Monday, May 27, 2024

Where's the Beach? Engineers have an answer!

In my research of best practices in climate change and sustainability education and policy in Greece, there are two projects I would like to feature as inspirational, and great hands-on problem solving opportunities for students, and communities.

Where's the Beach?

What most folks see in the photos from the island of Lefkada on this page is evidence of why it is one of the most popular destination islands in the Ionian Sea. Miles of long, quiet sandy beaches, some of the best water/wind sports locations in the world, and a remarkably cute downtown area with lots of local shops attract thousands of Greek and European tourists each year. With calm inland harbors, it is a destination for recreational sailboats of all sizes exploring the Ionian coast. It is not surprising that tourism and related industries is the primary source of income for a majority of the island's 23,000 residents. 

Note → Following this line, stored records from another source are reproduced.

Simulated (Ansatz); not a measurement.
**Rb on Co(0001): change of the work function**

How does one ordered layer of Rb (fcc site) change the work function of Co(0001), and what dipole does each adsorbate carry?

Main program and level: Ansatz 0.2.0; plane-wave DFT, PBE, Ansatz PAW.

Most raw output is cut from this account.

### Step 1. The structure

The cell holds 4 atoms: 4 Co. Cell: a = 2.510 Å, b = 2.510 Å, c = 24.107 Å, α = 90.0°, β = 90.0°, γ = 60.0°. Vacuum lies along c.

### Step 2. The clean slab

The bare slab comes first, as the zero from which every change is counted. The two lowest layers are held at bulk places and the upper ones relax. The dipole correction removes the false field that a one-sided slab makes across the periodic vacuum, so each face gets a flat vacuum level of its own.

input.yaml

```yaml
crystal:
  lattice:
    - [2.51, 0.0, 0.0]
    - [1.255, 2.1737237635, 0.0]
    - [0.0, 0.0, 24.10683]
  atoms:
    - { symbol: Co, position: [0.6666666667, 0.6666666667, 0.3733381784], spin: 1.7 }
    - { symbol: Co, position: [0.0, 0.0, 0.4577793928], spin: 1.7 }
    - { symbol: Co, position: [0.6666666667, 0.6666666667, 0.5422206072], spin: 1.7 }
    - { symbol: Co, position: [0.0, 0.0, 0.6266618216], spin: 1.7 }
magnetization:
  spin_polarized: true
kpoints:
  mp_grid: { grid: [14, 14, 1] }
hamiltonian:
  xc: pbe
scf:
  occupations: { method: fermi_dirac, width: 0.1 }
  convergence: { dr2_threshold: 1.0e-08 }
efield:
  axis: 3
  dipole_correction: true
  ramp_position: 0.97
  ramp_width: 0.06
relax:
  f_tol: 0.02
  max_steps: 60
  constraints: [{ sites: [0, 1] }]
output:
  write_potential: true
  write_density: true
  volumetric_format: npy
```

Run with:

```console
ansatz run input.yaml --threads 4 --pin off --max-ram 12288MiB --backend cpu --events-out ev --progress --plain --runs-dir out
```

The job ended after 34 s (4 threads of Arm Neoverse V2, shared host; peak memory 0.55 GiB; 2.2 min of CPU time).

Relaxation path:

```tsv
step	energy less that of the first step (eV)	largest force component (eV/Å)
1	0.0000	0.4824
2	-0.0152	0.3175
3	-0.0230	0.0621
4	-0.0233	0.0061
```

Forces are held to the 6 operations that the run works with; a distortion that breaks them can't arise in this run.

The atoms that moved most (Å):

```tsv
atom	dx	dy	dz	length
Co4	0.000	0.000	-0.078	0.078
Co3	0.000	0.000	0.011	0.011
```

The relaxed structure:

However, for students at the 1st Technical High School of Lefkada  of Mr. Gerassimos Anagnostopoulos's Climate Detectives club, in these same pictures they see evidence of the impacts of climate change, and threats to the long term sustainability of the island. The Climate Detectives is a collaboration with the European Union, which encourages student clubs to explore local issues, and then provides high level data to help them understand the problem. What these students see in these photos, particularly over time, is that the beaches are shifting, eroding in one place, and extending in another. In addition, the erosion of the sea side beaches has led to damage to the roads to reach these areas. Lastly, as seas levels rise, these students are tracking the potential of flooding, which could significantly impact Lefkada Town, which barely rises two meters above sea level.


Using satellite data provided by the European Space Agency, as well as local municipal data showing sea level, these students tracked a pattern of thousands of tons of sand shifting from Northwest beaches up and around the northern tip of the island and ending up being deposited directly in front of the 50 meter wide deep channel that brings thousands of recreational sailboats each year. 


Led by Mr. Anagnostopoulos each year, the Climate Detectives club works to identify and analyze issues facing their community. I was impressed with the level of understanding these students had when I interviewed them about this year's project. The shifting sands problems threatens to have serious impacts to Lefkada. However, they also recognize the significant engineering challenge to solving the problem, whether by relocating tons of sand, or creating new infrastructure. 

I feature the Climate Detectives project because it is simply such a rich lesson. It checks all the boxes for relevance, sustainable development, and for my research project they're using math as a tool to understand threats to their own lives. Bravo!!

Incubating Transition

The second project scales this high school lesson up significantly, rigorously investigating problems facing communities due to climate change, and acting as an incubator for innovative solutions with ambitious goals. The CLuBe project,(Cluster of Bioeconomy and Environment of Western Macedonia))is based in the northern Greece town of Kozani, which is the center of a coal mining and burning economy that is rapidly transitioning away from fossil fuels. I first came across CluBe at the Skyros Academy, where their education director Valentina Plaka presented her work in Kozani, one of 100 cities in the EU committed to climate neutrality by 2030.

This ambitious goal of a relatively rapid transition has seen many of their coal power plants shuttered in the last five years, while many of the surrounding hills are now coated with solar panels like icing on cake. CluBe has been there from the beginning, acting as a catalyst for good ideas, and to bring sustainable energy dollars from international partners to the region. 

I sat in on a CLUBe conference on building the Bioeconomy, where entrepreneurs and EU funders had a chance to meet to find the best ways to bring sustainable industry to scale. I was impressed at the exciting projects in the room, from bio-plastics, to natural erosion control, to vertical farming, to closed loop manufacturing processes, great ideas in sustainability were represented.


I also met with mechanical engineer Vasileios Balachtsis, Deputy Head of Sustainable and Intelligent Transition Department with CluBe in Kozani, where he and a team of young engineers are putting research behind some of the most innovative ideas in sustainability, like getting hydrogen storage to scale. CLuBe has over 30 projects like this, and has grown from a few leaders, to a building full of mostly young engineers incubating new ideas, working with both business, and government to bring sustainable ideas from the drawing board, to communities.

In many of my interviews with students here in Greece, when I ask them if they are optimistic about the future, given the challenges of climate change, many of the glass half full students point to technology. Many students have faith that human ingenuity will help us engineer new climate solutions. If that happens here in Greece, it will be because of organizations like CluBe in Kozani, and staffed by students like the Climate Detectives I met in Lefkada. These are models for helping students, and policy makers understand the choices and challenges presented by climate change.